Addressing fundamental challenges in the design of new generation fuels

Funder: GENFUEL
Duration: 01 February 2014 – 31 January 2018
Staff Involved: Prof Vladimir Molkov, Dr Dmitriy Makarov

This FP7 MCA "Industry-Academia Partnerships and Pathways" project is coordinated by Shell Research Ltd (UK). There is a pressing need at the European and global levels to address challenges in the design of a new generation of fuels employing gasoline and ethanol blends. Abnormal combustion phenomena are a severe constraint to the use of much higher boosting pressures, which are needed for significant gains in efficiency and reduction in emissions. The area is vitally important for the reduction of GHG emissions and the resulting climate change impact of transportation. GENFUEL is an intersectoral collaboration that tackles fundamental challenges in understanding combustion mechanisms. University researchers will participate via secondments to interdisciplinary R&D projects. Industry approaches to R&D will be conveyed to each university via the short-term secondments of Shell researchers. To demonstrate commitment to a durable collaboration, Shell will jointly initiate follow-on or new projects. A lasting intersectoral collaboration will therefore be established. Ulster participates in a workpackage "Safe handling of sustainable fuels", including transfer of knowledge to Shell in the use of Ulster multi-phenomena turbulent burning velocity deflagration model and its validation against experiments available at Shell

Integrated safety strategies for onboard hydrogen storage systems - SUPERGEN H2FC Challenge

Funder: EPSRC

Duration: October 2013 - October 2017

Staff Involved: Dr D. Makarov, Professor V. Molkov

This 4 years project is focused at the main unresolved technological safety issues for hydrogen-powered vehicles, i.e. the fire resistance of onboard hydrogen storage. There are about 15,500 accidental car fires in Great Britain annually (Fire statistics. Great Britain, 2010-2011). The most widespread for car use Type 4 tanks are made of carbon-fibre reinforced polymer (CFRP) and can stand in fire up to 6.5 minutes before catastrophic failure. To "prevent" catastrophic failure of tank in a fire it is equipped by temperature-activated pressure relief device (TPRD) with currently typical orifice diameter of about 5 mm. A release from 70 MPa storage tank from such TPRD produces a flame of up to 15 m long and separation distance to "no harm" criteria of 70 C of about 50 m. Moreover, due to so-called pressure-peaking effect a typical garage will be destroyed by such a release (about 300-400 g/s) in 1-2 seconds. Use of such onboard storage excludes evacuation of people from the car or safeguarding of people from the car by first responders. To reduce mass flow rate through TPRD and reduce flame jet length would require increased level of fire resistance of Type 4 tanks from today's 1-7 minutes to about or more than 30 minutes.

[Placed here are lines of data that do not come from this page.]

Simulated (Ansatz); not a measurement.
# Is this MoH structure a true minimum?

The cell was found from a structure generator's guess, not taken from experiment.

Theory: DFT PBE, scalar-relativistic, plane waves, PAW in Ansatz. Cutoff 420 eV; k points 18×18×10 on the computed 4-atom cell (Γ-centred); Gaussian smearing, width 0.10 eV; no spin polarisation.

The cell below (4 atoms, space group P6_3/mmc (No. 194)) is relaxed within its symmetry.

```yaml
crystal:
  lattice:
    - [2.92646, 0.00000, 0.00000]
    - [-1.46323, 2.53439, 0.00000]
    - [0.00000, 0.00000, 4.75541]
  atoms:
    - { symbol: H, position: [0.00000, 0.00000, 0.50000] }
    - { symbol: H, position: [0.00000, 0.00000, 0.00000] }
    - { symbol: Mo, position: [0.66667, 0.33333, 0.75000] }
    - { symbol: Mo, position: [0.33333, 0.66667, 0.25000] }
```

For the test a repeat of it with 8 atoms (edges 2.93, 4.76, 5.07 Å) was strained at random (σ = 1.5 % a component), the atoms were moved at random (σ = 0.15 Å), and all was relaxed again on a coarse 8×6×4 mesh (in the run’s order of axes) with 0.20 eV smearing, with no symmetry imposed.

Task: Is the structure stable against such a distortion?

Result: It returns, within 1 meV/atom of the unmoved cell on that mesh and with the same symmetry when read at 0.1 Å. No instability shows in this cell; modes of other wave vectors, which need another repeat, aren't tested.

The project aims to develop novel safety strategies and engineering solutions for onboard storage of hydrogen. This aim will be achieved through realisation of the following objectives:

  • Hazard identification study and risk assessment
  • Critical analysis of current safety strategies and engineering solutions
  • Numerical study of potential fire attacks from adjacent vehicles on road or in car parks
  • Numerical study of conjugate heat transfer from fire to storage tanks of different design and extent of fire protection by CFD technique, including IP of the University of Ulster
  • Finite element analysis to simulate response of tanks of different design to external fire
  • Experimental study of prototype designs to increase fire resistance of onboard storage
  • Numerical simulations to evaluate the reduction in mass flow rate achievable with the proposed increase of cylinder fire resistance
  • Novel storage and safety solutions, including materials for a liner
  • Development of engineering criteria of tank failure to formulate requirements to testing protocol
  • Effect of safety strategies and novel engineering solutions on socio-economic aspects of hydrogen economy.

This project will provide novel safety strategies and tested engineering solutions to increase fire resistance to the level that jet flame length will be reduced to allow self-evacuation and rescue operations on a car in case of fire. Potential beneficiaries are not only growing number of hydrogen-fuelled vehicle owners, members of their families, bus drivers and passengers, yet wider public. Indeed, inherently safer fuel cell vehicles would perform in fire with the same or less consequences compared to fossil fuel cars. The project staff will work in collaboration with project partners to ensure and maximise impact across potential beneficiaries: industry, regulators and public safety officials, academia, and public.